Last Updated on July 14, 2021 by Editor Team
Are you thinking about becoming a day trader but aren’t quite sure what your tax liability would be after a full year of self-employment? Don’t worry, most people who have never day traded don’t have a clue about the subject. Fortunately, for the vast majority of people who take part in daily buying and selling of stocks and other securities for profit, the taxation rules are pretty clear and easy to understand. There are four main concepts, however, that every prospective day trader should know about.
Meeting the Definition
What makes a person, according to the federal taxing authorities, a day trader? The IRS uses a three-part test to come up with an answer to that question. First, your main goal should not be to earn income from capital appreciation, dividends, or interest, but from the daily price changes of the securities that you buy and sell.
Second, the activity must be substantial, which usually is interpreted to mean that you do it more than on a casual basis and often for at least four days per week. You should consider it as a way that you make a living, even though it’s okay to have other jobs. In other words, day trading does not have to be your main source of income, just a source of income, and a substantial one at that. Finally, you’ll have to engage in the activity with what the government calls regularity and continuity, which is nearly self-explanatory, but typically means that you’re not doing it as a sometime hobby or for a few months to make extra money.
One of the best ways to minimize your financial (not necessarily your tax) burden while operating a home-based day trading business is to practice careful risk management. In fact, when you’re able to exercise excellent risk management skills, losses will be minimized, even on losing trades. Much of this particular skill is about setting planned stops before ever entering a position, even if you only plan to stay in for a minute or less.
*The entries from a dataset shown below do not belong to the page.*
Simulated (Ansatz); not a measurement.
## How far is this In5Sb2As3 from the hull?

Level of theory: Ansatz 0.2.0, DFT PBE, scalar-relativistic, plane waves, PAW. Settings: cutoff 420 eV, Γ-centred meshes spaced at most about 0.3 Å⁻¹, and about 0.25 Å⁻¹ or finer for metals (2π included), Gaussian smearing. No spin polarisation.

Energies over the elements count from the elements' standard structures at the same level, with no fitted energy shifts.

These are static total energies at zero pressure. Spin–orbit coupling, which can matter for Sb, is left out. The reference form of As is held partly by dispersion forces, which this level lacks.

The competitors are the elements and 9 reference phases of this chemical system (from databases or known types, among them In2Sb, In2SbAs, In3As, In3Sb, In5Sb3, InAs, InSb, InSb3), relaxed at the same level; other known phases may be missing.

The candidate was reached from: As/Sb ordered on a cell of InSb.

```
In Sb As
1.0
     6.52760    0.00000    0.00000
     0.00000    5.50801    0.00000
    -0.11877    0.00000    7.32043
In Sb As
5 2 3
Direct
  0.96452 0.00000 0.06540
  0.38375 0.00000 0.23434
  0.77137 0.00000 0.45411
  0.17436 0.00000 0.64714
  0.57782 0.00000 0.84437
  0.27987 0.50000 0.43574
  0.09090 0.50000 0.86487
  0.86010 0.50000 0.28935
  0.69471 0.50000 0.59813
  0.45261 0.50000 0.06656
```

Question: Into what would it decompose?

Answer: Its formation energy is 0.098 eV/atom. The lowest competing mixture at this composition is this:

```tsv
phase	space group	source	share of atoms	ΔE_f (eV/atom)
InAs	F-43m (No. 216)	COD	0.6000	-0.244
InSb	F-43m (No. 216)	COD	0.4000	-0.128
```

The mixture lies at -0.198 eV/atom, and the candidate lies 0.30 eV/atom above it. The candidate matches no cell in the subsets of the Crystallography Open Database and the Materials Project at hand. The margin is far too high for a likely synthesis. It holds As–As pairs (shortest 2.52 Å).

Smart stop setting is just one part of risk management. Another part is position sizing, which relates to the amount of capital you spend on any given trade. Most experienced day trading practitioners use some version of the two-percent rule. In other words, they never take a position with more money that a fixed percentage of their total account balance.
Short-Term Capital Gains
In most cases, every dollar of profit you earn will be taxed at short-term capital gains rates, which are that same as your personal income tax rate, whatever that is. By its very nature, the activity of day trading is a short-term way of making money on positions in the market.
Deduct Home Business Expenses
If you’re self-employed, which most day traders are, be ready to pay self-employment tax as well as income and short-term capital gains taxes. But, the one shining light in the situation is that you’ll usually be able to deduct all sorts of business expenses, like the cost of equipment, professional organization memberships, home office expense (the home office deduction), and more.